Yes. I think everything is political. Women choosing to take their clothes off for money; the increasing sexualisation of society and the exponential increase in strip clubs since the first ‘official’ UK one opened in 1995, is no exception.

Where did the inspiration come from?
I worked as a waitress in stripclubs for 5 years and I wrote lots of poems about that time, which eventually formed the beginnings of the show. I wanted to question the statement ‘it’s a free choice’ and explore the roles women are given in our society. As well as just make a fun show that put accessible poetry at the heart of it.

What are the myths about the sex industry?
That stripping isn’t part of it. That stripclubs somehow belong to the genre of ‘nightlife’ rather than ‘sex industry’. Even legally, it is still at a council’s discretion as to whether they are classed as ‘sex entertainment venues’ or just as a regular bar or cafe.

Where are you on the Pussycat Dolls?
I mention then in the play! As a reference to the protaganist, Nina not being able to tell her mum she’s a stripper because of what the neighbours might say – even though the neighbours love the Pussycat Dolls.

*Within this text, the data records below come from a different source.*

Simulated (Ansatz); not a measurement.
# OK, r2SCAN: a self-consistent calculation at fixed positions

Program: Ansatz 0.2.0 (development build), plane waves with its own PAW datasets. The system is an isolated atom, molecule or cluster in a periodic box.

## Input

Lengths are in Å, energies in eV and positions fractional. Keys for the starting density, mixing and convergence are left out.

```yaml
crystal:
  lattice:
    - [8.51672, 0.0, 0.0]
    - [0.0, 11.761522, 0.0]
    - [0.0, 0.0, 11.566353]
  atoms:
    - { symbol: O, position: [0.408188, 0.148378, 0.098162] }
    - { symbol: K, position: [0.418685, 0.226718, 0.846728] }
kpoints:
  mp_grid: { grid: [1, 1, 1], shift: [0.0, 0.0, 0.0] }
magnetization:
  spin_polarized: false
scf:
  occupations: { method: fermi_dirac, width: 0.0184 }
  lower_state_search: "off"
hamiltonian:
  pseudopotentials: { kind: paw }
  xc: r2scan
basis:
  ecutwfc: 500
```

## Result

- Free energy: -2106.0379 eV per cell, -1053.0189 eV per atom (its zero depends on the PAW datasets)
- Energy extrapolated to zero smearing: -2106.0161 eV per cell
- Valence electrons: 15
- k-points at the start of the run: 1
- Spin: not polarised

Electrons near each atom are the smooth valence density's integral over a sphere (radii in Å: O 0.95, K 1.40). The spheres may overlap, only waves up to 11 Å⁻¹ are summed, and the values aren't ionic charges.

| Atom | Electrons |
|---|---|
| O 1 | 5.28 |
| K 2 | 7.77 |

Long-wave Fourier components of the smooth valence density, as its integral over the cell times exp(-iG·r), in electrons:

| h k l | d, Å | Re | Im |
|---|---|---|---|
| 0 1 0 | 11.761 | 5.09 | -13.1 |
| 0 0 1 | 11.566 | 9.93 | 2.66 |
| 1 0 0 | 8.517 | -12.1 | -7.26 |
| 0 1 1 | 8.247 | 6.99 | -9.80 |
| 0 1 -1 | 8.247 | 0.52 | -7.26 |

I’m not keen on their image at all (and I think it’s hopefully had it’s day now), but the generic, bland music coming out of the US which is given forced airplay  is what offends me more!

Other than performing, what are you most looking forward to at WOW?
Oh everything! I’m looking forward to Shabnam Shabazi telling me a tale in a car; to Equals Live and to all the many discussions that sound amazing, with some of my favourite women of the world.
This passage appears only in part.